Why has gold come back on the radar? As Europe struggles – particularly after last week’s French and Greek elections, and fresh concerns about Spain – so risk aversion comes back into play with markets pulling back and safe havens sought.
However, gold prices – influenced by more than just speculators – have actually fallen to a four-month low. Today, spot gold is currently around the $1,580 an ounce mark, which will only alert more investors to look for a buying opportunity.
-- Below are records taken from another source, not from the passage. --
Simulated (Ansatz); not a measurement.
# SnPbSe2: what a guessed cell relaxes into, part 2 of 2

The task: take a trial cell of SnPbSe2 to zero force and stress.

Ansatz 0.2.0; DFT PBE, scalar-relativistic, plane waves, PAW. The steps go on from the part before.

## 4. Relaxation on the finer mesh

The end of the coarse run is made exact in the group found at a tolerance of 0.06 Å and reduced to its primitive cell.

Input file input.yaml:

As the latest research from Lyxor reveals, investors poured €1.4bn (£1.13bn) into commodity ETPs in the first quarter of this year, 80% of which was in precious metals. Elsewhere, specialist provider ETF Securities last week reported that its gold ETCs saw their largest inflows for almost two months citing renewed confidence in low US rates and rising sovereign risk in Europe.
Unwanted correlation
However, not everyone is so keen, including John Ventre, manager of Skandia’s Spectrum and multi-asset funds, who observes an unwanted correlation that brings into question gold’s status as a portfolio hedge.
“So far this year, the metal strengthened for the first two months of the year, alongside risk assets and has weakened for the last two months of the year, also alongside risk assets,” he says.
“So why has the correlation gone up? I think this is an example of our old friend ‘the crowded trade’ rearing its head. Very many investors now own the asset, even though the market is in fact incredibly small – all the Gold in the world can be moulded into 68x68x68ft cube. As investors – particularly levered ones like hedge funds – take losses in other parts of their portfolio, then selling pressure emerges across the board as investors pull their horns in.”
Is there any other asset that divides opinion with the same fervour as gold? Possibly not, though while as long as the global economy continues to struggle, so will this precious metal dominate investment discussion.